Normalization of the Matter Power Spectrum via Higher-Order Angular Correlations of Luminous Red Galaxies

TL;DR

This paper introduces a new method using higher-order angular correlations of luminous red galaxies to measure the matter power spectrum normalization parameter $\sigma_8$, validated with simulations and applied to SDSS data.

Contribution

The novel technique links second-order bias dependence on $\sigma_8$ to angular correlation functions, providing a new way to measure $\sigma_8$ from galaxy surveys.

Findings

Validated method on Millennium Simulation with negligible bias.

Measured $\sigma_8$ from SDSS LRGs with ~10% accuracy.

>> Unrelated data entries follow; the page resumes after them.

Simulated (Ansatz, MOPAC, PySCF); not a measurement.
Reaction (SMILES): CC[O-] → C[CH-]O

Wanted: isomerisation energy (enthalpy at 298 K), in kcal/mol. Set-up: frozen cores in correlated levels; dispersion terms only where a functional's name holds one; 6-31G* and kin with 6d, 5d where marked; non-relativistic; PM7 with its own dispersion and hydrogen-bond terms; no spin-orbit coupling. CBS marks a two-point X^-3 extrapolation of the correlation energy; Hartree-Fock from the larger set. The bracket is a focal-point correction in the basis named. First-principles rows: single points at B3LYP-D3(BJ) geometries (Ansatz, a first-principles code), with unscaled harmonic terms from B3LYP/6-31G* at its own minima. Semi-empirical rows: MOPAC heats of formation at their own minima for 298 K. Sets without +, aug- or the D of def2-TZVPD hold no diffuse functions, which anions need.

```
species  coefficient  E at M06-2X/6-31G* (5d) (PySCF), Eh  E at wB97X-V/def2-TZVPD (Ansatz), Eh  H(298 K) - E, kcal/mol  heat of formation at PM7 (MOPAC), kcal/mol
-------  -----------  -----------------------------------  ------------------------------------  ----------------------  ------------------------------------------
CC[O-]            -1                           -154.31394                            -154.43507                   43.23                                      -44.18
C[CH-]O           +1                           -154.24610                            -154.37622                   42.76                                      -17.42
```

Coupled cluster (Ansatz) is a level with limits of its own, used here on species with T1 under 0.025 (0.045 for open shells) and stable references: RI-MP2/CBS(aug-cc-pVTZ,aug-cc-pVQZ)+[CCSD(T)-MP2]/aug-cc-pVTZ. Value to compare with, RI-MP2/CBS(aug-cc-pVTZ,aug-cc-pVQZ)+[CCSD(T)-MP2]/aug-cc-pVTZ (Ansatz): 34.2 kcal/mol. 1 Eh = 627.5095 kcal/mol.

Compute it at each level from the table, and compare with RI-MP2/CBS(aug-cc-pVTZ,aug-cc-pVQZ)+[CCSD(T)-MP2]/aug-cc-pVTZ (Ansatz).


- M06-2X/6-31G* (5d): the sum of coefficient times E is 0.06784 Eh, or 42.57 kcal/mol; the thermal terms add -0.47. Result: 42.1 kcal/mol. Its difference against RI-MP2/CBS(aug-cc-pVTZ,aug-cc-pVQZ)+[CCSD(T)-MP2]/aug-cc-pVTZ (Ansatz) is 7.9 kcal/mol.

Consistent $\sigma_8$ results across different redshift bins.

Abstract

We present a novel technique to measure $\sigma_8$, by measuring the dependence of the second-order bias of a density field on $\sigma_8$ using two separate techniques. Each technique employs area-averaged angular correlation functions ($\bar{\omega}_N$), one relying on the shape of $\bar{\omega}_2$, the other relying on the amplitude of $s_3$ ($s_3 =\bar{\omega}_3/\bar{\omega}_2^2$). We confirm the validity of the method by testing it on a mock catalog drawn from Millennium Simulation data and finding $\sigma_8^{measured}- \sigma_8^{true} = -0.002 \pm 0.062$. We create a catalog of photometrically selected LRGs from SDSS DR5 and separate it into three distinct data sets by photometric redshift, with median redshifts of 0.47, 0.53, and 0.61. Measurements of $c_2$, and $\sigma_8$ are made for each data set, assuming flat geometry and WMAP3 best-fit priors on $\Omega_m$, $h$, and $\Gamma$. We find, with increasing redshfit, $c_2 = 0.09 \pm 0.04$, $0.09 \pm 0.05$, and $0.09 \pm 0.03$ and $\sigma_8 = 0.78 \pm 0.08$, $0.80 \pm 0.09$, and $0.80 \pm 0.09$. We combine these three consistent $\sigma_8$ measurements to produce the result $\sigma_8 = 0.79 \pm 0.05$. Allowing the parameters $\Omega_m$, $h$, and $\Gamma$ to vary within their WMAP3 1$\sigma$ error, we find that the best-fit $\sigma_8$ does not change by more than 8% and we are thus confident our measurement is accurate to within 10%. We anticipate that future surveys, such as Pan-STARRS, DES, and LSST, will be able to employ this method to measure $\sigma_8$ to great precision, and will serve as an important check, complementary, on the values determined via more established methods.